A close encounter of the 4th kind ... he thinks he is a UFO.
FWIW, I read
Chariots, back in 1972. It was mostly a cobbling together of unconnected curiosities (e.g. the Nazca lines, which remain without explanation, as the people group was, as far as is currently known, not a literate society). His claim that Israel's Ark of the Covenant was a radio transceiver is patently absurd:
* The ark could not have been a capacitor, as the chest was covered inside and out with gold, and the mercy seat (the lid) was solid gold. A capacitor consists of two plates, with an insulator between, and the ark was just one "plate".
* Further, a radio needs a tuned resonant circuit, a capacitor and an inductor (a conductive wire wound around a ferrous core). Nothing about the ark's construction was a winding, nor was there anything resembling a ferrous core.
* Further, a radio needs vacuum tubes or semiconductors in multiple stages to amplify the transmitted and received signals.

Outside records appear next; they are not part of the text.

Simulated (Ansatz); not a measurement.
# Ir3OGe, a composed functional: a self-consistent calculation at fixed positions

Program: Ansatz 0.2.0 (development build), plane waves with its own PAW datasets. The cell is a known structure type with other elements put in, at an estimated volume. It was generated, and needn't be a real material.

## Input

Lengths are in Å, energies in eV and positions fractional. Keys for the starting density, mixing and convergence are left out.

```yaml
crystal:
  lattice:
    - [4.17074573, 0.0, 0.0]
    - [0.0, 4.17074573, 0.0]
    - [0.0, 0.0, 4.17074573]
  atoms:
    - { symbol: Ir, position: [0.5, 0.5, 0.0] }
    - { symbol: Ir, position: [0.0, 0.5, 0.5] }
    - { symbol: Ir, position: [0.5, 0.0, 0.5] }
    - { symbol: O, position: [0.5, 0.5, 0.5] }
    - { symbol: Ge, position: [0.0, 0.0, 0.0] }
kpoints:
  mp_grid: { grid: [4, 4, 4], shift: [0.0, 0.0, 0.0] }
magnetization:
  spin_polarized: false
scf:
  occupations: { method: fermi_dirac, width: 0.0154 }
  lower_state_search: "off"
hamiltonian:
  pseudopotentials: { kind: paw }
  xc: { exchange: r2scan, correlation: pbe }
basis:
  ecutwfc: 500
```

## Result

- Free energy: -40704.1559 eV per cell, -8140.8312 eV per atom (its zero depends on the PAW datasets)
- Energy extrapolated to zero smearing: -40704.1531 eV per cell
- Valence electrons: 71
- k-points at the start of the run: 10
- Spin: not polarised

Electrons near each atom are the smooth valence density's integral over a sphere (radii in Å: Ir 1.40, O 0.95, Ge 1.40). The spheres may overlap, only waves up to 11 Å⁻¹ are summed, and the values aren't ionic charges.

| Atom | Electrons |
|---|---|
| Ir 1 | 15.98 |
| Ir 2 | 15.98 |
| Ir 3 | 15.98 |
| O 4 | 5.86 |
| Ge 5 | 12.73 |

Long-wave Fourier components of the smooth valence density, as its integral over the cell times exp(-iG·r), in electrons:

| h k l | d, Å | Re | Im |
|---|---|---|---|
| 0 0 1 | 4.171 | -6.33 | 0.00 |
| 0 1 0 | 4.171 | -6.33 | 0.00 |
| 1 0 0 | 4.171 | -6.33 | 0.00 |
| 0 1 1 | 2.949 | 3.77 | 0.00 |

* Trying to summarize, to transmit just to Earth orbit requires large amounts of power; the necessary power source was lacking, and the necessary very large antenna was similarly missing (sorry guys, the cherubim could not be an antenna, as they were shorted together by the second best known conductor, the gold of the mercy seat).
Even as a first trimester student at DeVry I knew enough about electronics to recognize the absurdity of von Daniken's claim. He also added an, "I seem to remember ...," claim that anyone who had actually read the Pentateuch knew was a silly fabrication.
So, yeah, his ideas don't get respect for me. Sadly, his real close encounter of the eternal kind may have been less than pleasant.